Users’ Experience Interacting with the Web
A primary consideration in selecting users is their experience interacting with the web. For example, some assistive technologies (AT) are complicated and difficult to learn. A user with insufficient experience may not know how to use the AT effectively. And a very advanced user might know uncommon work-arounds to overcome problems in a website that the “average” user would not be able to handle.
In the early stages when you are first learning how people with disabilities interact with the web, it is usually best to get people with a fairly high experience level. (Involving Users in Evaluating Web Accessibility says more about different experience levels in later evaluation phases.)
Working with Users
Follow common practices for working with people informally and formally, for example:
- Develop appropriate relationships with your users. For example, spending time talking informally over lunch may help you work together more comfortably.
- Ensure informed consent and other research ethics. For example, tell participants in studies that they are free to stop at any time.
- Treat people with disabilities and older users with the respect you would any other users. For example, respect their time and provide appropriate compensation.

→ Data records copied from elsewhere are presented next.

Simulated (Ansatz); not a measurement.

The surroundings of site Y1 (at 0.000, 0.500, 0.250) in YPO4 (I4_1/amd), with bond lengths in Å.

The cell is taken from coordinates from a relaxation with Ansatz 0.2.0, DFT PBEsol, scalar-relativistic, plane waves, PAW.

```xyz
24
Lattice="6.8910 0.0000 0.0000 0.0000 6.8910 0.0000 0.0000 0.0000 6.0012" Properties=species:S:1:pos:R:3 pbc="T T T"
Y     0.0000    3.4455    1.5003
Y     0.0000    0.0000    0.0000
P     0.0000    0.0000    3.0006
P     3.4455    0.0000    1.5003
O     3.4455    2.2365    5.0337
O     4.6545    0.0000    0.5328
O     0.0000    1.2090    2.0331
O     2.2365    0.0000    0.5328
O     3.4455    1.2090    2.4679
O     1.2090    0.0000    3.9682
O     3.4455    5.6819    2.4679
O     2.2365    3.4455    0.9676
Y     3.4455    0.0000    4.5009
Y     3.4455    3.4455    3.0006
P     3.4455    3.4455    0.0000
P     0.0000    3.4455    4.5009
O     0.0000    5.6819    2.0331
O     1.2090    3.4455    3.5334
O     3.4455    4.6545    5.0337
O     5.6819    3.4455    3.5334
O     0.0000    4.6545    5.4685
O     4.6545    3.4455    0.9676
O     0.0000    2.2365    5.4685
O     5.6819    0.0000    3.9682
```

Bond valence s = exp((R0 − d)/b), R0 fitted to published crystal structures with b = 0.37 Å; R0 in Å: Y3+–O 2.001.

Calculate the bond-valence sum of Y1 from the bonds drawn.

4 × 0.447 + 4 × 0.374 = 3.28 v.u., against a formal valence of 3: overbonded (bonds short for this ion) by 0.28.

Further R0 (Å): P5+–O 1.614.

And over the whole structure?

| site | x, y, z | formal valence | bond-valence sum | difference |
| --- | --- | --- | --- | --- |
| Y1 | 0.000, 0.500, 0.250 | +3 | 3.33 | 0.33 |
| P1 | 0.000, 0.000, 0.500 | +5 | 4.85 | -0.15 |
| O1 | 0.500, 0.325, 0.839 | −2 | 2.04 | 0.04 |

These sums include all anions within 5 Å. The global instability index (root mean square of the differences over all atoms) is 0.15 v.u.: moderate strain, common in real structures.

There are resources on the web that provide detailed guidance on working with users. For example:
- The RESPECT Code of Practice
- Interacting with People with Disabilities, Assistive Technology and Location
- Specific considerations for users with cognitive and learning disabilities, including sample consent forms:
Combine User Involvement with Standards
Including users with disabilities and older users with accessibility needs is key to making your accessibility efforts more effective and more efficient. Yet that alone cannot address all issues. Even large projects cannot cover the diversity of disabilities, adaptive strategies, and assistive technologies. That is the role of accessibility standards.
- For websites and web applications, using comprehensive standards such as Web Content Accessibility Guidelines (WCAG) helps ensure that you address all issues. Combine user involvement with evaluating conformance to WCAG to ensure that accessibility is provided to users with a range of disabilities and situations.
- For authoring tools such as content management systems (CMS), blog software, and WYSIWYG editors, follow Authoring Tool Accessibility Guidelines (ATAG).
- For browsers, media players, and other ‘user agents’, follow User Agent Accessibility Guidelines (UAAG).
More Information and Guidance
This document briefly addresses a few points of a very complex topic. Many resources on other aspects of involving users throughout projects are available on the web, such as:
- Involving Users in Evaluating Web Accessibility provides more details on specifically on evaluation with users.
- Just Ask: Integrating Accessibility Throughout Design provides detailed guidance on incorporating accessibility throughout projects. For example, see Incorporating Accessibility Early and Throughout.
Terminology
- adaptive strategies
- Adaptive strategies are techniques that people with disabilities use to improve interaction with the web. For example, increasing the font size in a common browser. Adaptive strategies include techniques with mainstream browsers or with assistive technologies.
- assistive technologies
- Assistive technologies are software or equipment that people with disabilities use to improve interaction with the web. For example, screen readers that read aloud web pages for people who cannot read text, screen magnifiers for people with some types of low vision, and voice recognition software and selection switches for people who cannot use a keyboard or mouse.
- user characteristics
- User characteristics typically include things like age, job responsibilities, software, hardware, environment (for example, home, shared office, private office, shared public terminal), computer experience, and web experience. User characteristics can also include type of disability, adaptive strategies used, and experience with specific assistive technologies.
- web content
- Web “content” generally refers to the information in a web page or web application, including text, images, forms, sounds, and such. More specific definitions are available in the WCAG documents, which are linked from the Web Content Accessibility Guidelines (WCAG) Overview.